Rep. Ro Khanna (D-CA) recently introduced H. Res. 1005, a non-binding House resolution supporting creator rights (Congress-speak for "this is important to talk about and here's what we officially think" without making an actual law).
Khanna's office also published a companion Creator Bill of Rights framework that details the seven specific protections the resolution endorses.
(via ) flagged this excited about the 4th item:
Clearly, ATproto already aligns with this. After looking at it myself, some of the other resolutions in the "Creators Bill of Rights" also seem relevant for the ATmosphere as further opportunities to find alignment.
3. Clear, transparent, and predictable revenue-sharing terms between platforms and creators for the content and labor that generate value for those platforms,
How does this translate to protocols? Who is the platform this applies to? If money changes hands contractually, there's likely an institution that can classify as "the platform".
4. Ability for creators to maintain decentralized, opt-in, direct relationships with audiences who choose to engage with their work, enabling creators to move between platforms without losing their audiences;
ATproto solves this! More platforms and protocols should join.

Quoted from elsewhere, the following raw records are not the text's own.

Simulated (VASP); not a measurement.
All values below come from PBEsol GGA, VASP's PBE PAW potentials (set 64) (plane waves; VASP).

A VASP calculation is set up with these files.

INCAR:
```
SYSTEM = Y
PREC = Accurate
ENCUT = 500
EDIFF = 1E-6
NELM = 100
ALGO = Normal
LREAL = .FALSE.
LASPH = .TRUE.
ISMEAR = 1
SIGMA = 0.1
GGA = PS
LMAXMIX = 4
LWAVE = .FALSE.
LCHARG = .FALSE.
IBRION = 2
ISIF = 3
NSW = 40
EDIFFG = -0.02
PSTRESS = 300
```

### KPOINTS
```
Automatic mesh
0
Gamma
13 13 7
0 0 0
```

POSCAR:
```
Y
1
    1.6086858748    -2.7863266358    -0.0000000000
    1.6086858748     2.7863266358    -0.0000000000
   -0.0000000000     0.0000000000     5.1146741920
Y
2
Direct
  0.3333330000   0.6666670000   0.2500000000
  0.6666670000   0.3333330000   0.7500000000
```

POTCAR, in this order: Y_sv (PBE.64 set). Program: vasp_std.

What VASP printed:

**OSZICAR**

5. Offering robust small business resources to creators and digital workers, supporting transparency around platform algorithms that affect compensation and visibility, and protecting workers against misclassification under existing federal labor law;
The ATproto community is uniquely positioned to advance this. If there's anything from this Creator Bill of Rights document I'd want to align my own work with it's this one.
7. Transparency, consent, and accountability standards related to the use of artificial intelligence and synthetic media that materially affect creators’ identities, reputations, or livelihoods.
ATproto doesn't have mechanisms for machine readable feed algorithms transparency. That could be something interesting to explore for algorithmic governance and user choice.
I wonder who the primary drivers of this resolution initiative are. Could be useful allies to have in our ecosystem.